I posted this in response to someone in JFO who has a WS that is considering moving out of state and taking some of the kids and I was messaged that this information is helpful generally so I am re-posting it here at their suggestion. Most of this info is helpful generally, but it was tailored to his specific situation. If this isn't appropriate I apologize in advance.

I KNOW this is really hard. Take a day or two to focus on what I am going to tell you, do what you need, and then get back to the emotional turmoil - unfortunately that isn't going anywhere so there will be plenty of time to deal with everything SI is telling you about the roller-coaster you just found yourself on. But do this legal stuff now - here's why, and note:

I am a lawyer - not a family lawyer and as such this is not my legal advice, but my personal opinion based on my own experience and having seen several divorces up front and personal. Please seek legal counsel ASAP to assist you with figuring out what does and does not apply in your jurisdiction and how you can best proceed as what everyone, including myself is telling you, that may or may not be applicable in one way or another depending on where you live.
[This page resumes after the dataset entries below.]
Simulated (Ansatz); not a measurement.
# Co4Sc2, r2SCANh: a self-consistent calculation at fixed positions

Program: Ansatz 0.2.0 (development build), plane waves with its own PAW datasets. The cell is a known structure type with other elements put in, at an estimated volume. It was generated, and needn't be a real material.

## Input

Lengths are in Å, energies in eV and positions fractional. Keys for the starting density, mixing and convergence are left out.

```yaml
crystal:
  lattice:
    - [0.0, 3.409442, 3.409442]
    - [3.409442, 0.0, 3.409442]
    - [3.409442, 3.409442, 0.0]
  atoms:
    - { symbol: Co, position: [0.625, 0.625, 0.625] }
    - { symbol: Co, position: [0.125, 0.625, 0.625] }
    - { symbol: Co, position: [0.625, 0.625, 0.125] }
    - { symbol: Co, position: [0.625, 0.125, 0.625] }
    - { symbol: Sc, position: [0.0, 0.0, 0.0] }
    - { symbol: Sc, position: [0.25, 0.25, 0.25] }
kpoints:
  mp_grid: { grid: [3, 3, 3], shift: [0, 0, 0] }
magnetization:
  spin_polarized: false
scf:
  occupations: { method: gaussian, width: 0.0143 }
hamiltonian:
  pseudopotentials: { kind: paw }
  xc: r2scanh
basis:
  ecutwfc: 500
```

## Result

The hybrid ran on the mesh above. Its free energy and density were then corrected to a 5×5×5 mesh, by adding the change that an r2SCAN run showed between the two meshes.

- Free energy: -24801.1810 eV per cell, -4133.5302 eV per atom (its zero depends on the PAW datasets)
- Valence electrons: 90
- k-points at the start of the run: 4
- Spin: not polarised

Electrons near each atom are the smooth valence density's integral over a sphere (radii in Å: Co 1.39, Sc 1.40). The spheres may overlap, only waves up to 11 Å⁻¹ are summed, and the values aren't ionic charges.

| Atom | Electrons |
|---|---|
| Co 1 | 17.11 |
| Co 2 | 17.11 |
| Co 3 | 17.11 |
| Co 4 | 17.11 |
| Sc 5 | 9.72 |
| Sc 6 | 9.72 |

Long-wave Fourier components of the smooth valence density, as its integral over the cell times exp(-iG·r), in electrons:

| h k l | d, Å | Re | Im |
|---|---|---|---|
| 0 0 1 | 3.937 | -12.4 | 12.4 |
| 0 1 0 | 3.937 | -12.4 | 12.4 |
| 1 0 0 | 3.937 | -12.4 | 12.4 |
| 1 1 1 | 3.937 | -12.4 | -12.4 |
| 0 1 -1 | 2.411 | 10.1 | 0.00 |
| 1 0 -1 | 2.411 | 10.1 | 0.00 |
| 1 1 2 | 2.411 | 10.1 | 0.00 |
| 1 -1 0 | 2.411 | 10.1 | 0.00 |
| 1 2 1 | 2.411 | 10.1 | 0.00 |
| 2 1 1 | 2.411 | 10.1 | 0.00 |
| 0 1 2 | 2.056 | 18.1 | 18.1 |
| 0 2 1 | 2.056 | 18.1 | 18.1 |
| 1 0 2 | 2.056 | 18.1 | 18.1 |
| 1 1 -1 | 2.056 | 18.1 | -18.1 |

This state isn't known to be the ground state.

Proceed right now as if you are 100% sure you are getting divorced AND proceed like it will be a nasty one. If that changes, so be it, you can always withdraw a divorce complaint and just because you take a very offensive stance does not mean you cannot lighten up later. By nasty I do NOT mean exchanging nasty words with your WS (in fact IMO all communications on your end should be as cordial and un-nasty as possible). I mean nasty in that you find yourself fighting over things you never imagined, and that you cannot resolve even the simplest thing without a long-drawn out battle AND nasty in that your WS is saying one thing to you and doing another.

You can do the vast majority of these things, with counsel, without things getting ugly. Best case scenario is that you and your STBX are civil and decent and don't need counsel...but there are countless stories of people who started that way and it got nasty/ugly. Getting counsel - or at least meeting with counsel for a free or low cost consultation where they can explain the specifics of your jurisdiction's divorce rules and processes will help YOU have some power over the situation.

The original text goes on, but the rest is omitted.